BOSTON -- For fans, players and political leaders who celebrated the Red Sox's World Series title with cries of "Boston Strong," the championship provided a jubilant finish to a season that was shadowed nearly from the start by the April bombings at the Boston Marathon.
The morning after he cheered the victory inside Fenway Park, Ed Carlson returned Thursday to the marathon finish line he had crossed months earlier, 20 minutes before the bombs went off, and then had scrambled to find his children in the ensuing chaos.
"It was quite a year," said Carlson, 51, of Princeton, Mass. "To be at the marathon and then to be there for the World Series -- I still tear up thinking about it."
The success of the Red Sox, who finished last in their division only a year ago, became a welcome surprise and eventually a symbol of resilience for a city recovering from the twin bombings that killed three people and wounded more than 260.
Jarrod Clowery, a carpenter from Stoneham, Mass., who suffered severe burn and shrapnel injuries in the April 15 bombings, said he was inspired by the Red Sox.
"No one gave them a chance after that season last year... but they started growing those beards, they became a unit, and they turned around and won a World Series," said Clowery, who has three friends who lost limbs in the blast. "I'm proud of those guys and happy for those guys."
On Wednesday night, after the Red Sox defeated the St. Louis Cardinals in Game 6, thousands of fans clogged the streets around the finish line. It was a quieter scene Thursday morning as traffic sped over the blue and yellow line painted permanently on Boylston Street and people stopped on the sidewalk to offer a solemn tribute.

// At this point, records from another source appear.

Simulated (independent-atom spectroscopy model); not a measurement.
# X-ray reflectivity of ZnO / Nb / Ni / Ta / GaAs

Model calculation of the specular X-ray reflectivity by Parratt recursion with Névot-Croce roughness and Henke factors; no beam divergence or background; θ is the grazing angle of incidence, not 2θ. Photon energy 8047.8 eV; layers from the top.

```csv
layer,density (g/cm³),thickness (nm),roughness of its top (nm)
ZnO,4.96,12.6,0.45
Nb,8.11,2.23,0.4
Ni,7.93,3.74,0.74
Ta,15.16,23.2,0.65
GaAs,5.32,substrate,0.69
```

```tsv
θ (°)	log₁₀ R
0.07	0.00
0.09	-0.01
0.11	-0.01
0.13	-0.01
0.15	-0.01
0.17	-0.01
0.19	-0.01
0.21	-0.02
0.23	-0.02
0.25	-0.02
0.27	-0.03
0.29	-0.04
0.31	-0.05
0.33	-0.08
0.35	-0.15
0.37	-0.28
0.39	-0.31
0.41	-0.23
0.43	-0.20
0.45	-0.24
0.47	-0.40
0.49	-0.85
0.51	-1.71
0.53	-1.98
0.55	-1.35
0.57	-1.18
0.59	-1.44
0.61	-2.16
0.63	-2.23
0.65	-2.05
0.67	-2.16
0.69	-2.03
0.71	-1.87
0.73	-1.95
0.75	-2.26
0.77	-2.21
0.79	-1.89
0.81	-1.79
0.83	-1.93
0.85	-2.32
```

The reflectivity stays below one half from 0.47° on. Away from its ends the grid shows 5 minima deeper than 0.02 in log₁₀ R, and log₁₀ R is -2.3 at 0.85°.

Carlson, who was taking in the scene with his 17-year-old daughter, wore a new Red Sox World Series Champions baseball hat along with the same blue and yellow marathon jacket he wore to every Sox game he attended over the season. At Wednesday night's game, he had his marathon medal in his pocket.
"It put some finality to the whole thing," he said. His daughter, Maggie, still remembers the fear she felt the day of the bombing.
"We were torn apart by this," she said. "And we were able to come back and win the World Series. It just shows how resilient we are."